We remember because we were told as kids that nothing is impossible, that good beats evil and that eating spinach gives you muscles.

Sure, we found out half of what adults told us was wrong. But they were right about the anything-is-possible propaganda. We lived to see the Cubs win the World Series, didn’t we?

Several No. 15s have beaten No. 2s. (You’ll recall Middle Tennessee upsetting Michigan State in 2016.) And No. 14s have beaten No. 3s in four of the last five tourneys alone. From No. 13s on up, there are upsets galore.

But that No. 1 dominance over No. 16 is absolute, like an iron fist.

Why even celebrate making it to the tourney, all you No. 16s, if you’re just so many cheese snacks?

For No. 16s this year, we’ve got Maryland-Baltimore County against Virginia, Pennsylvania against Kansas, Radford against Villanova and North Carolina Central or Texas Southern against Xavier.

Should all those No. 16s have their return-trip tickets set for the morning after their likely one-and-done games? Probably.

But we in the United States believe in miracles, remember?

There’s still hope the Kardashians will spontaneously combust and airplane food will become edible. We think drones someday can save us from pizza pickups and Sarah Huckabee Sanders will tell the truth.

Villanova was a No. 8 seed when it won the championship in 1985, and Wisconsin was a No. 8 seed when it made it to the Final Four in 2000. Aberrations? Yes, but also dents in the armor of the absolute.

Others cracks were No. 13 Princeton upsetting No. 4 UCLA in 1996 and No. 14 Cleveland State upsetting No. 3 Indiana in 1986.

‘‘You’ll see a 16-seed beat a top seed some year,’’ giddy Hampton coach Steve Merfeld said after his No. 15 Pirates beat No. 2 Iowa State 58-57 in 2001.

Maybe Merfeld was delirious. Sure, he was. The little potbellied guy got lifted from behind by a player, and as his legs and arms thrashed in the air with joy, he looked like a june bug that had bounced off a screen door and landed upside down on the floor.

What would it take for a No. 16 to beat a No. 1? First off, the No. 16 would have to be jacked out of its collective mind, and the No. 1 would have to be bored, unable to take its foe seriously.

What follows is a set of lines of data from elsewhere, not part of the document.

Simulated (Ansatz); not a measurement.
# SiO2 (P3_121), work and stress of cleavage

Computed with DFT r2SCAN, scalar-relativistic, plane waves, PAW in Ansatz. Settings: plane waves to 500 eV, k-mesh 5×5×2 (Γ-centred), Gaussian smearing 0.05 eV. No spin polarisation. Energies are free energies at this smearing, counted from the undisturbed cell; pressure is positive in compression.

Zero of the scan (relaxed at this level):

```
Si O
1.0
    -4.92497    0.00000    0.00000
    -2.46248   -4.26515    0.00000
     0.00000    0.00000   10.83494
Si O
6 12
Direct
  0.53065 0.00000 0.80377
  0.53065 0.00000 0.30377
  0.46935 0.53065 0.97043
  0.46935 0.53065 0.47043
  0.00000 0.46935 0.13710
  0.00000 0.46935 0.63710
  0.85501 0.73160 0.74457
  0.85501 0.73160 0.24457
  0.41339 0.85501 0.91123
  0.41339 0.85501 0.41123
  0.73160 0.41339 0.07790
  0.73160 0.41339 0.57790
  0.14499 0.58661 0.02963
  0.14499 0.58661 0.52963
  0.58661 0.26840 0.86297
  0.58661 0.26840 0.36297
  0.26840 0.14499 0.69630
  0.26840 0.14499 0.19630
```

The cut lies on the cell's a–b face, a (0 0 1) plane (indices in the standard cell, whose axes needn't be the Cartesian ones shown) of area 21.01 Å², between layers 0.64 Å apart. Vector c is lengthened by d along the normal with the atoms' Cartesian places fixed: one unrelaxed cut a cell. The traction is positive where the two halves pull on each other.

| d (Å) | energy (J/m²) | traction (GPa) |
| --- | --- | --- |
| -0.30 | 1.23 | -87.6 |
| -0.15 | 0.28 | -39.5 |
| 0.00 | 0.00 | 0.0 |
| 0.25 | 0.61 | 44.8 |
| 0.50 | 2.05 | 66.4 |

The No. 16 would have to be red-hot on three-pointers, and the No. 1 would have to be ice-cold from everywhere.

The No. 16 would have to keep the No. 1’s rebounders off the boards and make almost all its free throws.

The No. 16 would need one or two players having career games, making plays they never had made before. (I’ll give you San Francisco’s Bill Russell and his 27 rebounds against Iowa in the 1956 final or Duke’s much-detested Christian Laettner going 10-for-10 from the field and 10-for-10 from the line in a victory against Kentucky in the Elite Eight in 1992.)

It would help if the underdog got off to a fast start, if the favorite had to travel a long way to a dull place, if the underdog had played against big teams before and wasn’t afraid and if the favorite’s star got in foul trouble.

Critical, too, would be something that disarmed the favorite, such as Princeton’s backdoor offense or a gunning freak in the style of Indiana State’s Larry Bird.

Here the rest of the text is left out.